I guess what brought this to mind was the presidential race here in the United States. Everyone wants to be well thought of even when they clearly lack the substance on which a good opinion might be based. What evidence is there that one candidate or another is working on behalf of the electorate whose vote s/he seeks? How much of what is being said is said simply as a statement the candidate hopes the electorate will not check? How much of it is self-serving twaddle?

In an age of yuppie conformists, it is hard to find a (wo)man with sand, with substance. Rarely do these feather merchants get called out. Why? Because it takes too much energy for too little payback. And yet once in a while, in one venue or another, the conformist and his foundation is called out. Take, for example, this snippet from the 2007 movie, "Charlie Wilson's War."  

It gets so tiring to deal with people who think they've got it right because others agree with them. No need for experience or perspiration -- the rules are the rules and "we" abide by them while others surrender themselves to the twisting confusion of actually finding out.

I would like to think I was a more kindly soul, but the fact is that after all these 'Buddhist' years, I am not. I can only swallow so much of correct and approved beliefs before I resort to a sometimes enraged loneliness. Those who can't don't bother me. Those who won't and yet insist on being highly regarded in a world of conforming tapioca turn me into a candidate for a charge of Murder One.

Loneliness is no joke. I get it. But my patience only extends so far. And then ... and then ... "will you please stop fucking around?!!!!"

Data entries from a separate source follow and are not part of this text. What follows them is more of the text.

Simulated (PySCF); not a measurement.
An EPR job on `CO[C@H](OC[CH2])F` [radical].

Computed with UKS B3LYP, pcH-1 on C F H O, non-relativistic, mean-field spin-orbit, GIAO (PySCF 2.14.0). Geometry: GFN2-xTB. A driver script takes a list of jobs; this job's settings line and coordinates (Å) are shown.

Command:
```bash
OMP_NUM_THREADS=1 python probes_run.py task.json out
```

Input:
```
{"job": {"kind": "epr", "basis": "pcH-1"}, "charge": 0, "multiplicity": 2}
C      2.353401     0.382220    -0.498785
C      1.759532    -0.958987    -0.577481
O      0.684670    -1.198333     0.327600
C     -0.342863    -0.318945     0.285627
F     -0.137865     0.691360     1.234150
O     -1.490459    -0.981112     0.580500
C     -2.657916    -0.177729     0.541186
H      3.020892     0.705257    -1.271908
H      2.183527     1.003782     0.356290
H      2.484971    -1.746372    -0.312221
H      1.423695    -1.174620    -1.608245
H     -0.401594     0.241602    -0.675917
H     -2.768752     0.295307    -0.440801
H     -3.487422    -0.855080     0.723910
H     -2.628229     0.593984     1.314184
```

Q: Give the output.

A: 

Naturally, I am not a fool....

He said, foolishly but without regret.


  1. I heard about the buddhist monk, who after spending years in a Chinese prison, said his greatest fear was that he'd lose his compassion. I wonder what that might be like, because i'm pretty sure i'd harbor other more pressing fears. And i wonder how honest his answer was. It was the answer of a good buddhist, not a guy in prison. But we like our self portraits to be ennobling.

  2. I believe he gave that answer to the Dalai Lama who had asked him what was the hardest part of being imprisoned by the Chinese.

  3. Speaking of foolishness, I have always liked Thannisaro Bhikkhu's take on it, having been very very foolish in my life:

    "As the Buddha once said, when you recognize your foolishness, you are to that extent wise. This may sound obvious, but when you think about it, you see that it teaches you some important things about wisdom. In fact, the realization that you've been foolish contains within itself many of the basic principles of the Dhamma. To begin with, this kind of realization usually comes to you when you see you've made a mistake you could have avoided. In recognizing that much, you recognize that your actions do make a difference: Some actions are more skillful than others. In recognizing that the mistake came from your foolishness, you recognize the principle that your ideas and intentions played a role in your actions, and that you could have operated under other ideas and intentions. You could have been wiser — the mistake wasn't preordained — and you've got something to learn. That right there is the beginning of wisdom."